This is an archived article that was published on sltrib.com in 2011, and information in the article may be outdated. It is provided only for personal research purposes and may not be reprinted.
Lehi • Much as in professional baseball, a Major League Soccer coach must be a manager of people and time.
More than any other sport in America, MLS resembles MLB in its diversity of nationalities and length of season. This year, Real Salt Lake began in February. It will, if all goes well, conclude with a league championship in November.
So, when Real Salt Lake stumbled in August, losing four of five matches, Jason Kreis' main responsibility as coach was to keep his players together and focused, to reinforce his belief in their abilities.

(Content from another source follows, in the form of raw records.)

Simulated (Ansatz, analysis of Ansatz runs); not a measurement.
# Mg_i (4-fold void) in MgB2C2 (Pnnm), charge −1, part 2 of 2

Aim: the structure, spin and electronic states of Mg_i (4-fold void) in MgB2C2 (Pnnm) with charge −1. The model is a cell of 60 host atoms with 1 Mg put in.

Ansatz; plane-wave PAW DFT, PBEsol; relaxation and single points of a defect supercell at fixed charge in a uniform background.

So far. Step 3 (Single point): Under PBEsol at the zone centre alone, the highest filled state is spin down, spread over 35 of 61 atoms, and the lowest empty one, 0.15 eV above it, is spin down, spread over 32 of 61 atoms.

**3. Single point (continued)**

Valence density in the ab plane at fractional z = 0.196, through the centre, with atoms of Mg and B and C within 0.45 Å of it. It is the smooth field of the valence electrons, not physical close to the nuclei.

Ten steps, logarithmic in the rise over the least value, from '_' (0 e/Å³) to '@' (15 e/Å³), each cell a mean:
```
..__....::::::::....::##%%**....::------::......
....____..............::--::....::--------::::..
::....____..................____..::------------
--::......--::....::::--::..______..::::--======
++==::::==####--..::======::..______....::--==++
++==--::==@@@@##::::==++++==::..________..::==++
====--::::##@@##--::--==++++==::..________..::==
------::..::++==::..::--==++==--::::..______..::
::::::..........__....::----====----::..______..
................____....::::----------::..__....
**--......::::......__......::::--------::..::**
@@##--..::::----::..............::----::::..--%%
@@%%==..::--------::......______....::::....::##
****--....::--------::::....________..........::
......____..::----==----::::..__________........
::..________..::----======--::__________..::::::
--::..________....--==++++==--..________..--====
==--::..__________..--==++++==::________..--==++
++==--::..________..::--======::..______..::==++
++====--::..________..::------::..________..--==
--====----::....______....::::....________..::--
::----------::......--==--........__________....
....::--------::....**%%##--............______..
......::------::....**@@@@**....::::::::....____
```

"I still believe that the most important job of any professional coach is not necessarily tactics or techniques of how you want guys to play," Kreis said, "but just managing people. I look at my job as a coach to try to get them to perform as close to their potential most of the time. It's never going to be perfect, but trying to get as close to perfect as often as possible."
Thanks to three consecutive victories, including two away from Rio Tinto Stadium, and what should be a spirited home game scheduled for 7 p.m. Saturday against Sporting Kansas City (10-8-10), it appears that RSL (13-7-6) is close to being back in peak form.
With nine points earned in its last three games, RSL finds itself not only one point away from the league's third-best record and an automatic first-round bye in the playoffs, but in competition once more for the Supporters Shield which goes to the team with the most overall points.
The Supporters Shield carries with it a berth into the CONCACAF Champions League.
"It's easy to get sucked into the [negative] hype," said RSL defender Robbie Russell. "But we knew we were a good team and we were getting a few unlucky bounces. If you look at the scores of those games, it wasn't like we were getting blown out."
Players learned not to read or listen to the media.
"You have to believe in yourself," Russell said.
RSL is still not playing at a level where it was earlier this season, when it opened with four consecutive MLS victories and played for the CONCACAF Champions League championship an effort that fell one goal short.
In 2010, one season after coming from nowhere to earn its first MLS Cup, RSL rolled to the league's second-best point total. Real was dominant, losing just four times. But the team bombed out in the first round of the playoffs.
"Now we're getting results, but I don't think we're halfway comfortable with how we're playing," RSL midfielder Andy Williams said. "Compared to last season, we hit our valley the last three games of the season heading into the playoffs and that didn't help. Hopefully, we got our bad patch last month out of the way."
As RSL struggled in August, Kreis used video sessions to instruct on technical aspects to climb out of the hole. He did not ignore the mental side.
"It's important to remind yourself of [the peaks and valleys]," Kreis said. "It's hard for somebody like myself. I'm sure a lot of these guys have similar mentalities to me. I want perfection all of the time, so I can get down on myself. But we have to remind ourselves that that is human nature, there are going to be good times and bad times.
"We've given ourselves a chance at the Supporters Shield and if we have a chance, you know me, we're going for it."